The United Kingdom Gambling Commission has unleashed its biggest ever fine of £13 million, and its target for that is the Caesars Entertainment brand. The UK arm of the huge US casino company was hit with the fine following the regulatory body making the discovery that it failed to prevent problem gamblers from losing hundreds and thousands of pounds. This comes just 2 weeks after the body fined Betway £11.6M in what was a record fine until this and a month after Mr Green were fined £3M.
As part of the sanction handed out to Caesars, the Commission said that the company would have to make a series of improvements so as to improve its social responsibility and money laundering measures.
Following the conclusion of the investigation which led to this decision by the Gambling Commission, three senior managers took the option to surrender their personal licences and leave the company altogether. What’s more, investigations are continuing with regard to Personal Management Licence holders.
Caesars Entertainment is the owner and operator of 11 casinos across the United Kingdom, including the Empire and Playboy casinos of London. It will now pay the £13 million fine due to various systematic failings relating to the way the company made decisions surrounding its VIP players between January 2016 and December 2018. These failings included the following social responsibility issues:
- The inadequate interaction with a player who was known to have previously opted for self-exclusion and then proceeded to lose £240,000 over a period of 13 months.
- The inadequate interaction with a player who lost £323,000 over 12 months and had also displayed various signs of problem gambling. This included 30 separate sessions of gameplay that exceeded five hours each.
- A player being able to lose £18,000 in one year even though she informed staff that her savings had been spent and that she only worked as a self-employed nanny. The player also informed Caesars that she was borrowing money from family members and utilising an overdraft facility to be able to fund her gambling activities, but she was still allowed to continue gambling.
- The inadequate interaction and source of funds check on a customer who identified himself as a retired postman and who proceeded to lose £15,000 in a period of 44 days.
Money Laundering Causes More Problems from Caesars
It wasn’t only social responsibility that the company had sanctions imposed on it for, but money laundering issues, too. These included the operator not proceeding to carry out adequate source of funds checks on a player who was provided the opportunity to deposit around £3.5 million into his account and lose a total of £1.6 million in just three months. Other money laundering failings included:
- Inadequate evidence gained over the source of funds from a politically exposed person (PEP) who proceeded to lose £795,000 during a 13-month period.

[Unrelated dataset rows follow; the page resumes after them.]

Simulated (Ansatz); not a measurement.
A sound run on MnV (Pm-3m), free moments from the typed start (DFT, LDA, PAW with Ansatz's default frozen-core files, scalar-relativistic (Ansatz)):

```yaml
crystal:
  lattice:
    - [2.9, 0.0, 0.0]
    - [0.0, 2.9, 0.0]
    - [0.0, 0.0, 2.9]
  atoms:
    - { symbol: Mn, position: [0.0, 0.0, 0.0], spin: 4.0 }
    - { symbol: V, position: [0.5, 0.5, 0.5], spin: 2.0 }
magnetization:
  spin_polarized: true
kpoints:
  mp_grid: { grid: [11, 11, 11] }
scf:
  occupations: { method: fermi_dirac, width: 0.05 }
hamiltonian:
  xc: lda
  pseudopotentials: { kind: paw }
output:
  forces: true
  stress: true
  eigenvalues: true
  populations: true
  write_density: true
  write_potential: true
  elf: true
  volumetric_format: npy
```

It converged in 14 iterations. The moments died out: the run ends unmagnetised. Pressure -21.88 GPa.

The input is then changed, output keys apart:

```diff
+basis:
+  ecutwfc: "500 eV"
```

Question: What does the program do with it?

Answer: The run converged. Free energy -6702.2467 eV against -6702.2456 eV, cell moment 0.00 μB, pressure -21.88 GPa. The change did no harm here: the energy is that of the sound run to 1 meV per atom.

- No enhanced customer due diligence (ECDD) performed on a customer who went on to lose £240,000 over 13 months.
- Inadequate source of funds checks done on a customer who identified herself as a waitress and was allowed to deposit and play with £87,000 in 12 months and who proceeded to lose £15,000 in the same time period.
“We have published this case at this time because it’s vitally important that the lessons are factored into the work the industry is currently doing to address poor practices of VIP management…”, said Chief Executive of the Gambling Commission, Neil McArthur. “The failings in this case are extremely serious”, he continued. “A culture of putting customer safety at the heart of business decisions should be set from the very top of every company and Caesars failed to do this”.
The CEO went on to say that investigations would now continue into the individual licence holders involved with the decisions taken. “We are absolutely clear about our expectations of operators – whatever type of gambling they offer they must know their customers. They must interact with them and check what they can afford to gamble with – stepping in when they see signs of harm”, he finished off with.
Fine to Be Put Towards Combating Problem Gambling
The full £13 million fine to be paid by Caesars Entertainment will be placed into a fund for the National Strategy to Reduce Gambling Harms. It is this same fund that saw various top UK betting firms to commit to certain pledges in order to enhance safer gambling in the United Kingdom.
This sanction handed out to Caesars is just the latest in a growing line of tough regulatory action that the Commission has proceeded with recently. Since January of this year, there have been suspensions on the operating licences of Stakers Limited, International Multi-Media Entertainments Limited and Addison Global Limited.
To add to that, the regulatory body has enforced various fines on companies, which have equated to £27 million altogether – and that’s just for the 2020 period, which is only in its fourth month. Those sanctions have included an £11.6 million fine for Betway and a £3 million fine for Mr Green.